We have few details of the manner in which the punishments of drowning and burying alive were effected; and probably the most authentic illustrations may be found in the representations of martyrdoms in ancient MSS., where the saint is seen precipitated into the river, or lowered into a draw-well; but the following account, in the Transactions of the Society of Northern Antiquaries,[2] affords a graphic sketch of the manner in which the criminal was sometimes consigned to the earth when buried alive.[3]

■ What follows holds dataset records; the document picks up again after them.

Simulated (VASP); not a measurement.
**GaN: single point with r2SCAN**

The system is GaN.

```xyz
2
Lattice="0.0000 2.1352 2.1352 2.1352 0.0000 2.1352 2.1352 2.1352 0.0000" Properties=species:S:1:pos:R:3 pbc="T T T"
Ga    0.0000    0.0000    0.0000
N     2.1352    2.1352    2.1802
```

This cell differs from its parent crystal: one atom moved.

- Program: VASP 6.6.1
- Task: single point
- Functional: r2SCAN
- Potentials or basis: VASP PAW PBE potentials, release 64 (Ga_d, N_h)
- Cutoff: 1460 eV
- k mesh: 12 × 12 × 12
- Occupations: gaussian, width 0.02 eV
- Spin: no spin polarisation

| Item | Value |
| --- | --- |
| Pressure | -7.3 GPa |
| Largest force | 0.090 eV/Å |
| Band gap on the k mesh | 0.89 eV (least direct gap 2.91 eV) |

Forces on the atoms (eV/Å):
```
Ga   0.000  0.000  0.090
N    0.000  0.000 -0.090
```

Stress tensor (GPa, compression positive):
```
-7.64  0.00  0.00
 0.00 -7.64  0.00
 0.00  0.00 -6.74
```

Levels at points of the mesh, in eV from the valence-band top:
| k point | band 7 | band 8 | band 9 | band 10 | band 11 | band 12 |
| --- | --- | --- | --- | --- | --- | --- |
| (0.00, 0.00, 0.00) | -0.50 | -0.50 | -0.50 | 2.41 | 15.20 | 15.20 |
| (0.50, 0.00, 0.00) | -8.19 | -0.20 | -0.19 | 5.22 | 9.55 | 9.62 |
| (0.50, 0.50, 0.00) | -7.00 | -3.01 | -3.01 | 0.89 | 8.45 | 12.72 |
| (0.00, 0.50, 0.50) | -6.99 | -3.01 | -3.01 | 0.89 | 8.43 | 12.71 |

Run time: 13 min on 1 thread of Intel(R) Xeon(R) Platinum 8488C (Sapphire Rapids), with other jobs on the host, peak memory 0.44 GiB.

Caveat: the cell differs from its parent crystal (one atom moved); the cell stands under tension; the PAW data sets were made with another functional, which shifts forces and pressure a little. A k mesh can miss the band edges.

On the 20th of October, 1835, some labourers were engaged in digging a boundary-trench through the moor near Haraldskiær, in the district of Veile, in North Jutland, when one of them, at the depth of 1½ ell under the surface of the ground, observed an arm and a foot of a human body. The next clay they pursued the search, and began by pulling at the limbs they had discovered, but could not get the body up, a circumstance which caused them no little surprise, as it lay in the soft soil of the moor. On digging round it, however, they observed on closer examination that it was fastened down in the mire with wooden hooks tight over each knee, and one over each elbow. The body was still further secured by cross-bands of strong boughs, one over the breast, the other across the abdomen. The head lay to the east, with the feet to the west. The boughs and hooks having been removed, the body was taken up, and found to be that of a woman, preserved in a mummy-like state. Fragments of the dress in which it had been clad showed that it had been concealed in that spot for many centuries. A few weeks after, a further search led to the discovery of several remnants of clothing and eight fragments of wooden hooks and stakes; but, as the water increased, and the weather was not favourable, the examination was suspended until July in the following year, when a complete investigation of the spot was undertaken. The depth of the morass was then ascertained to be about eleven ells (Danish). The body was submitted to the inspection of an anatomist, who pronounced it to be that of a woman about fifty years old. There were the full number of

  1. Lersner, loc. cit.
  2. Annaler for Nordisk Oldteyndighed, 1836-7, p. 160.
  3. We learn no details of this mode of execution from the "Praxis Criminis" of Millæus, fol. Par. 1558, nor from "La Practique et Enchiridion des Causes Criminelles, par Josse de Damhoudere," Louvain, 4°, 1554, although in the latter there is express mention of "la fosse" as one of the punishments common at that day.